Skip to contents

Li et al. (2025)'s test for general linear hypothesis testing (GLHT) problem for high-dimensional data under heteroscedasticity.

Usage

LHNB2025.GLHTBF.NABT(Y, B, O, A, n, p)

Arguments

Y

A list of \(k\) data matrices. The \(i\)th element represents the data matrix (\(n_i \times p\)) from the \(i\)th population with each row representing a \(p\)-dimensional observation.

B

A vector of \(k\) coefficients \((B_1,\ldots,B_k)\) specifying the linear combination of group mean vectors.

O

A length-\(p\) vector used to form \(\Omega = \mathrm{diag}(O_1^2,\ldots,O_p^2)\).

A

A length-\(p\) vector used in \(W = \Omega + A A^\top\).

n

A vector of \(k\) sample sizes. The \(i\)th element represents the sample size of group \(i\), \(n_i\).

p

The dimension of data.

Value

A list of class "NRtest" containing the results of the hypothesis test.

Details

Suppose we have \(k\) independent high-dimensional samples $$\boldsymbol{Y}_{i1},\ldots,\boldsymbol{Y}_{in_i}\ \text{are i.i.d. with}\ \mathrm{E}(\boldsymbol{Y}_{i1})=\boldsymbol{\mu}_i,\ \mathrm{Cov}(\boldsymbol{Y}_{i1})=\boldsymbol{\Sigma}_i,\ i=1,\ldots,k,$$ where the covariance matrices \(\boldsymbol{\Sigma}_i\) may differ across groups.

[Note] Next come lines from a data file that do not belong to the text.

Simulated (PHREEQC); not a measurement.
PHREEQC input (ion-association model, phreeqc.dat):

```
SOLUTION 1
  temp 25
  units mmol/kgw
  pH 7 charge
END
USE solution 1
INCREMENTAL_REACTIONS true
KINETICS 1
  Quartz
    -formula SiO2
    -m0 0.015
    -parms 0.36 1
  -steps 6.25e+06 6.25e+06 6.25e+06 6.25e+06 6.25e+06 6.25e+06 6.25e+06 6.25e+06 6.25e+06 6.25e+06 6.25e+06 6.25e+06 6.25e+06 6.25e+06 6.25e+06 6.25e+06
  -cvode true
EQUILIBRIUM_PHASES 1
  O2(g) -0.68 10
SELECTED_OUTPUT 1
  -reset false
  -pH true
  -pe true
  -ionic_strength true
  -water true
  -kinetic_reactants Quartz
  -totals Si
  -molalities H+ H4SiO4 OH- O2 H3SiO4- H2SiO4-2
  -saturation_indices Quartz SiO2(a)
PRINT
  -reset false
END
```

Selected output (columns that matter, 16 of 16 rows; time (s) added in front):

It is of interest to test the k-sample linear hypothesis $$H_0:\ \sum_{i=1}^k B_i\boldsymbol{\mu}_i=\boldsymbol{0}\quad \text{vs.}\quad H_1:\ \sum_{i=1}^k B_i\boldsymbol{\mu}_i\neq\boldsymbol{0}.$$

Li et al. (2025) proposed a random-integration-based U-statistic \(T_n\) (Eq. (5) in the paper), constructed using the weight matrix \(\boldsymbol{W}=\boldsymbol{\Omega}+\boldsymbol{A}\boldsymbol{A}^\top\) with \(\boldsymbol{\Omega}=\mathrm{diag}(O_1^2,\ldots,O_p^2)\). They showed that the standardized statistic \(Z=T_n/\sqrt{\hat{\sigma}^2}\) is approximated by \(N(0,1)\) under \(H_0\).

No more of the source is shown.